McHenry County officials say they are going to look at eliminating frozen or vacant positions to more efficiently plan for future spending.

The county board’s budget task force met Friday to talk about employee salaries and benefits, which make up more than 75 percent of general fund expenses. The task force is composed of the board chairman and committee chairmen. No decisions were made at the meeting.

There are 74 vacant county positions on the county’s payroll, defined as positions that are not filled but funded in the budget, and 34 frozen positions, defined as on the roster but neither filled nor funded, County Administrator Peter Austin said. The county employs almost 1,400 people, about 200 of them part-time employees.

Vacant positions can be filled by department heads, but after three months their necessity can be called into question by the board, Austin said. That has not been done in the past, but now is the time, he said. “It’s an opportunity to skinny things up and get a little bit more aggressive,” he said.
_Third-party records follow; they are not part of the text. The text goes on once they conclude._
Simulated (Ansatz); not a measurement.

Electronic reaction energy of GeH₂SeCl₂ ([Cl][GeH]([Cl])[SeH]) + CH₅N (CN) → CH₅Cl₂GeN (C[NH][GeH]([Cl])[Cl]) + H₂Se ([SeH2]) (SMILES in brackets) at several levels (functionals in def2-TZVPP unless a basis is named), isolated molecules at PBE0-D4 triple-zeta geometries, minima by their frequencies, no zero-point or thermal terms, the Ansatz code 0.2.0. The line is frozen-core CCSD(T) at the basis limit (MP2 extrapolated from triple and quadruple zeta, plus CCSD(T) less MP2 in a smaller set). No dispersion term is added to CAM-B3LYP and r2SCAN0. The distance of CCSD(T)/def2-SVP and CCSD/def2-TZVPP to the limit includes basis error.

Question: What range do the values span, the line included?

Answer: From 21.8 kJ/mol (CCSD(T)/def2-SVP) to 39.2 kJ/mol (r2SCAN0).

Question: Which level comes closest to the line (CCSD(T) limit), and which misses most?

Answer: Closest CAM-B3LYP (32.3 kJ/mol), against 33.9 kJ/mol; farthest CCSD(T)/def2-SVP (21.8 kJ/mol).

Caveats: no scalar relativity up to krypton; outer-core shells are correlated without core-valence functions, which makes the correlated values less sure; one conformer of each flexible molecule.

The McHenry County Recorder has nine frozen positions and eight vacant ones — mostly recording specialists — and 39 active employees, according to the county’s human resources department. Valley Hi Nursing Home has 16 vacant positions, mostly Certified Nursing Assistants, with 165 active employees, and the public health department has five frozen positions and 10 vacant ones, with 141 active employees.

“A lot of us are feeling like this is the new normal, and we’re not going to slingshot back,” he said, referring to the consequences of the economic downturn. “We can make policy-level decision to wipe these out and start fresh (with frozen positions). For vacant ones, we need to get aggressive about asking why has this position been vacant for 24 months.”

County board member John Jung Jr. called it “a shell game” played by department heads who budget for positions, then don’t fill them and tout their ability to save money. “At the end of the year they say, ‘Look, we’re helping you guys out, let’s take the funds out for something else,’” he said. “A lot of it is hocus-pocus.”

This was the budget task force’s second of four planned meetings that began in February. The next meeting is on Friday, April 13.